In the streaming age, falling in love with a new series often means preparing for heartbreak, writes Michael Gibbons.

FOR A TELEVISION NERD like me, few phrases strike fear quite like “axed”, “not renewed”, or the even more ominous “indefinite hiatus”.

It may be recency bias talking, but I don’t remember my favourite shows growing up being cancelled with the same regularity we see today. Series like The Cosby Show, Seinfeld and ER felt like they ran forever. When they ended, they did so on their own terms. The story concluded. The audience was prepared.

Now, in the era of streaming, it often feels like shows vanish without warning.

Netflix, the largest of the streaming platforms with over 325 million global subscribers, frequently finds itself at the centre of this conversation. Series are commissioned with fanfare, released all at once and then quietly shelved. Sometimes the story is left partially told. Sometimes it ends on a cliffhanger that may never be resolved.

Mindhunter is a great example. Critically acclaimed, it has lingered in limbo despite persistent calls for its return. There comes a point when hope fades into resignation and audiences learn not to get too attached.

To be fair, revivals do happen. The X-Files returned in movie form and later with a ten-episode reboot in 2018, and another iteration is reportedly in development by director Ryan Coogler for release in 2027. But these comebacks are the exception, not the rule. For every revival, dozens of unfinished stories remain suspended in streaming purgatory.

As a lifelong sci-fi fan, I’ll admit I feel this especially strongly in that genre. Shows like Firefly and Stargate: Universe have become legends precisely because they were cut short. Their cult status has only grown in the years since cancellation. Fan fiction and crowdfunding campaigns attempt to fill the gaps, but nothing replaces the original version.

There’s even an argument that some series benefit from ending prematurely. Better to burn brightly and be adored than to limp across a finish line. (We’ve all debated the final seasons of Lost and Game of Thrones.) But that’s a different conversation.

The real question is this: Do streaming platforms have a responsibility to commit to completing the stories they greenlight?

When Netflix, Prime Video, Disney+, HBO Max or Paramount+ approve a series, should there be a minimum guarantee? Two or three seasons, perhaps, regardless of viewing metrics. Should the public be told upfront how many seasons are planned? Or does the reality of ratings, algorithms and shareholder expectations make that impossible?

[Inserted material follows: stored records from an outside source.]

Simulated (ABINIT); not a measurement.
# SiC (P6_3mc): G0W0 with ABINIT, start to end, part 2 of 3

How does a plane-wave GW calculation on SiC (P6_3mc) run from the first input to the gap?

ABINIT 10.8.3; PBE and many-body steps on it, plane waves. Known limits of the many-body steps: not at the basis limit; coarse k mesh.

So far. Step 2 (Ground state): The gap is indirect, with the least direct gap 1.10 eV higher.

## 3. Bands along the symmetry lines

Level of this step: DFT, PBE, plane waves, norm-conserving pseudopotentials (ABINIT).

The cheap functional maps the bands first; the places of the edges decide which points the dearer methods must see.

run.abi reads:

In the peak TV era, content is abundant to the point of exhaustion. Hundreds of scripted series are released annually. Data consistently shows that a show’s first season is typically its most-watched, with viewership declining in subsequent seasons. From a business perspective, launching new series often makes more financial sense than nurturing existing ones.

But here’s the kicker: audiences are not just metrics. We invest time – six, eight, 12 hours at a stretch – into characters and worlds. When a show is cancelled abruptly, it doesn’t just disappear from a content library; it leaves behind a broken narrative contract.

There are rare victories. Sense8 was cancelled after two seasons despite being originally envisioned as a five-season arc. After intense fan backlash, Netflix reversed course long enough to produce a two-hour finale, allowing the story to conclude. It wasn’t perfect, but it was closure.

Contrast that with The OA, also pitched as a five-season saga and cancelled after its second season’s mind-bending reveal. The creators had a roadmap. The audience had faith. The ending never came.

Interestingly, while it may feel like science fiction suffers disproportionately, data suggests otherwise. According to Cancelled Sci Fi’s article ‘Do Sci Fi TV Shows Get Cancelled More Often than Other Genres? Here’s a Look at the Numbers’, genre television has flourished in the post-Lost era, with more sci-fi and fantasy series receiving multi-season runs than in previous decades. The problem isn’t limited to one genre. It’s systemic.

And it raises a broader issue — transparency.

What if platforms were upfront about their commitment? What if viewers knew, before pressing play, whether a show was conceived as a limited series, a three-season arc or an open-ended series? Even a clearly communicated minimum commitment would change expectations. Anything beyond that could feel like a bonus rather than a gamble.

Of course, this isn’t how the industry works. Subscription numbers drive decisions. Growth is prioritised over retention. A spike in new sign-ups often matters more than the passive loyalty of existing viewers. But subscription fatigue is real and so is audience frustration.

We can support the shows we love. We can watch them promptly, recommend them loudly and boost engagement. Beyond that, viewers have limited power. The larger shift may need to come from within the industry itself, with better protections for creatives, clearer development commitments and recognition that storytelling and those doing the storytelling are not infinitely disposable.

In an age where we pay monthly fees to global corporations for access to stories, it doesn’t seem unreasonable to ask for one thing in return — a promised endpoint.

As I lament the cancellation of two of my favourite shows that won’t return in 2026 – Duster, starring Josh Holloway, and the psychological horror Teacup – I’m reminded that sometimes the most frightening words in television aren’t spoken by a character at all.

They are “cancelled”.

Michael Gibbons is an Australian writer with a Bachelor of Arts (with Distinction) majoring in Screen and Cultural Studies.